At sometime or another you may run out of pins on your Arduino board and need to extend it with shift registers. This example is based on the 74HC595. The datasheet refers to the 74HC595 as an "8-bit serial-in, serial or parallel-out shift register with output latches; 3-state." In other words, you can use it to control 8 outputs at a time while only taking up a few pins on your microcontroller. You can link multiple registers together to extend your output even more. (Users may also wish to search for other driver chips with "595" or "596" in their part numbers, there are many. The STP16C596 for example will drive 16 LED's and eliminates the series resistors with built-in constant current sources.)
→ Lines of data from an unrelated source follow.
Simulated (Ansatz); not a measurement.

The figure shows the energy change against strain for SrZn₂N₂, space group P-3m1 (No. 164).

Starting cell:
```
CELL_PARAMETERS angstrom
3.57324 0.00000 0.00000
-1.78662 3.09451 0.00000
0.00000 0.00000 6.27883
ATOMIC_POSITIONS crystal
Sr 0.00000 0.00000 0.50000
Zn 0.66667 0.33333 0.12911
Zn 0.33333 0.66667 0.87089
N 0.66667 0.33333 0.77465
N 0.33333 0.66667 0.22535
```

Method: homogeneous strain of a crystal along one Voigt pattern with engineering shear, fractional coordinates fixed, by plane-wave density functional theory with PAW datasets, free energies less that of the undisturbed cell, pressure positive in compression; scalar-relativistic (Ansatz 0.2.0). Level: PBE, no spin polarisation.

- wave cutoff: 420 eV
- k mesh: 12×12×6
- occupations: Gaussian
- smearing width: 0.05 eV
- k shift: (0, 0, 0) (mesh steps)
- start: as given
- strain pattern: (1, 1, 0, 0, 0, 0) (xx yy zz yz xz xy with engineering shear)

How this all works is through something called "synchronous serial communication," i.e. you can pulse one pin up and down thereby communicating a data byte to the register bit by bit. It's by pulsing second pin, the clock pin, that you delineate between bits. This is in contrast to using the "asynchronous serial communication" of the Serial.begin() function which relies on the sender and the receiver to be set independently to an agreed upon specified data rate. Once the whole byte is transmitted to the register the HIGH or LOW messages held in each bit get parceled out to each of the individual output pins. This is the "parallel output" part, having all the pins do what you want them to do all at once.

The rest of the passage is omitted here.